“If you’re here at 5 a.m. Friday, you’re late to the party. Everyone else has been shopping for eight hours already,” said Clinton Fain, 27, standing at the front of a crowd that waited for Sears to open at the Augusta Mall early Friday morning. Like many shoppers, he had been shopping through the night to make the most of Black Friday sales that started Thanksgiving night.
“We started at Walmart at 9 p.m. (Thursday),” the Augusta resident said. “It was crazy. People got angry. Stuff went fast.”
His fiancée, Brooke Gilmer, said they stood in line for two hours to check out. After Walmart, they hit Old Navy, Bed Bath & Beyond, then Sears.
“I feel like a zombie,” Fain said. “I could drop right now.”
Andrea Skywark, of Grovetown, is a seasoned Black Friday shopper, and says this is the first year she has pulled an all-nighter.

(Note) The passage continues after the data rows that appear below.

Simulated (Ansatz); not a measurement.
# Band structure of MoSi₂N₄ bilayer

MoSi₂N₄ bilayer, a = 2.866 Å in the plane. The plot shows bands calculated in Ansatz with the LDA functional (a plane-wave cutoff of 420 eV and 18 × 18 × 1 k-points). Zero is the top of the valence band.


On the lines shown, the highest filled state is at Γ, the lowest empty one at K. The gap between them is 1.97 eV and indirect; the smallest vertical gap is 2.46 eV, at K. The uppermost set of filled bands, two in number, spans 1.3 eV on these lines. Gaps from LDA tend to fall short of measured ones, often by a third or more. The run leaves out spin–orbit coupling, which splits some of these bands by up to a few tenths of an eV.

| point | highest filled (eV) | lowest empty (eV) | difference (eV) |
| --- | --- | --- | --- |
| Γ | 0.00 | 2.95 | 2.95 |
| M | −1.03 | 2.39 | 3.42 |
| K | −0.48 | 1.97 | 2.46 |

She and her friend Tara Mason started at Kohl’s, then went to Walmart on Thursday evening.
“We didn’t head out until 11 p.m.,” Mason said. “We like to eat our Thanksgiving dinner.”
Skywark agreed. “Let Thanksgiving be Thanksgiving,” she said. “I wish they’d push back the sales to 4 a.m., like they used to be.”
The two also shopped Macy’s, where they found good deals on kitchen supplies, Bath & Body Works, and the food court at the mall, which was packed with shoppers.
Nearly half of Americans – an estimated 152 million people – will shop Friday, Saturday and Sunday, according to the National Retail Federation. That’s up from 138 million last year.
“Last year, I don’t think there were as many people,” Skywark said. “There weren’t as many mall stores open this early. This year, 75 percent of the stores are open and it’s only 4 a.m.”
The pair decided to hit a few more shops before calling it a night.
“I can assure you that my butt will be in bed by 8 a.m.,” Skywark said. “You can only shop for so long.”
Because Target opened at midnight, three hours earlier than last year, the rush of the crowd simply occurred earlier, said Terrill Fuller, an executive team leader at Target at Augusta Exchange.
After 11 Thanksgiving night, the store’s line stretched next door to Christmas Tree Shops. Target allowed 30 people to enter at a time, handing out tickets for popular items, such as TVs. Other hot sellers included Wiis, PlayStations, Kindles, portable DVD players, GPS systems and toys.
By 5 a.m., the crowd had died down, and by 10 a.m., it was a typical shopping day, Fuller said.
Kmart on Washington Road opened at more traditional Black Friday hours at 5 a.m., with a crowd of about 500 waiting for the doors to open. The store also had a large crowd shopping on Thanksgiving, said store manager Michael Sosby.
“We had a bigger turnout than we expected this morning, which is always good,” Sosby said. “Most of the door busters sold the way we expected them to. The crowd was very cooperative this morning.”
Minutes before 11 a.m., the second wave of shoppers started coming through the store.
“You always get a second wind. It slows down a little bit and then your second wind hits right before lunch time,” Sosby said.
However, not at all shoppers chose to shop the night away. Some didn’t reach their first shopping destination until about 9 a.m.
“We don’t really like the crowds. We don’t like traffic. And people are rude,” said Will Tyra, of Grovetown, who was shopping at Best Buy on Walton Way Extension with his wife, Amanda, and their young daughter.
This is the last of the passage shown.